Monday, September 25, 2006

The Disruptive Innovation Gap

When does a Business become a dominant business in its market, achieve outright market leadership, and continue the market growth onwards and upwards.

Answer: Innovation.

Innovation driven by creativity and excellence in products, operations, and distribution.

Christensen's Hypothesis

According to Clayton Christensen, author of "Innovator's Dilemma: When New Technologies Cause Great Firms to Fall", companies that become attached to "Sustaining Innovation" eventually disappear or lose their market leadership position. "Sustaining Innovation" is innovation derived from evolving the current product, serving profitable customers' needs, and focusing on investments driven by profit margins. On the other hand, companies that drive "Disruptive Innovation" create new markets with opportunistic and creative Innovation, take away market shares from existing players of "Sustaining Innovation", and eventually become market share leaders. "Disruptive Innovation" is derived from creating simple, easy to use products that appeal to the low-end of the market, or a new, untapped market. Frequently "Sustaining Innovation" companies are driven up-market in a response to the low-end "Disrupting Innovation" players thus relegating them to a smaller segment of the market.
Christensen observes that as the market need evolves from early market to market maturity, the performance requirement associated with use and adoption of products by the broader market changes, and companies that are only focused on "Sustaining Innovation" typically do not react to this change. These companies are serving the needs of their current customers (profits), and frequently, these customers are not representative of the broader market. Even though these companies know about this change in customer habits and needs, they are not in any position to re-define themselves to embrace this changing market environment. On the other hand, companies driving "Disruptive Innovation" frequently observe this change in customer adoption, and create innovative products for the low-end market or a particular untapped market that allow them to achieve leadership.

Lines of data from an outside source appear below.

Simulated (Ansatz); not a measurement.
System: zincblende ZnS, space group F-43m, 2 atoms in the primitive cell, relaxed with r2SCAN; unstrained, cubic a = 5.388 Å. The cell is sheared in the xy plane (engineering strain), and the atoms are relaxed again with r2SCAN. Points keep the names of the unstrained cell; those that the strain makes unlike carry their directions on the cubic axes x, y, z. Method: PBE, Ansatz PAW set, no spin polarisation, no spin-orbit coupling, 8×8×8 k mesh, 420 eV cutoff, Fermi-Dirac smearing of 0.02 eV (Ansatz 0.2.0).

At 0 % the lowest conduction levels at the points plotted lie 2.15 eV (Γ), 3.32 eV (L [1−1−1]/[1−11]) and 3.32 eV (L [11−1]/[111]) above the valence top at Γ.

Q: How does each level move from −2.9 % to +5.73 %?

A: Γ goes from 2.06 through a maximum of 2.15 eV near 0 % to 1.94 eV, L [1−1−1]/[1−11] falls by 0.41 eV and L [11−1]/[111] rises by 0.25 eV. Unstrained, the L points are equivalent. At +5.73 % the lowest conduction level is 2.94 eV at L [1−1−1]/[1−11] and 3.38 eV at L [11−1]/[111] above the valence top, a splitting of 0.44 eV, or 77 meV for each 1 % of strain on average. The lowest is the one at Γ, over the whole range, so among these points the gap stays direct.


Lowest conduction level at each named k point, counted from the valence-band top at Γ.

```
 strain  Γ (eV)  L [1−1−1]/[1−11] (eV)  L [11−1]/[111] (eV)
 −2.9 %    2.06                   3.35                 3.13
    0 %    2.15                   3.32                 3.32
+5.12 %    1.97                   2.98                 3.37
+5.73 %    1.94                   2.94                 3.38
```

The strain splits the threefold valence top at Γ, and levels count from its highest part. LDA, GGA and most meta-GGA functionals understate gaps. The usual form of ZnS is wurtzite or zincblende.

Further, Disruption and Commoditization happen in parallel - so for the companies attached to "Sustaining Innovation", it is a double whammy - lose market to Disruption and lose profits to Commoditization. What ends up happening is the "Sustaining Innovation" company creating a product that is too good for the broader market and hence cannot command the premium price any more. On the other hand, the Disruptor, who is not worried about price margins, provides a product that is initially focused on the low-end market need or a particular unserved market segment, and begins capturing market share.

Some Questions

What happens to the "Disruptive Innovator" as we travel in time and as the markets evolve?

When and how does the "Disruptive Innovator" overtake the "Sustaining Innovator" ?

How does the market share for the "Disruptive Innovator" grow beyond the market share of the "Sustaining Innovator"?

To understand this further, let us look at the chart below titled "The Innovation Gap". (This is a variation from the model discussed by Christensen; I have tried to piece together the underlying concept)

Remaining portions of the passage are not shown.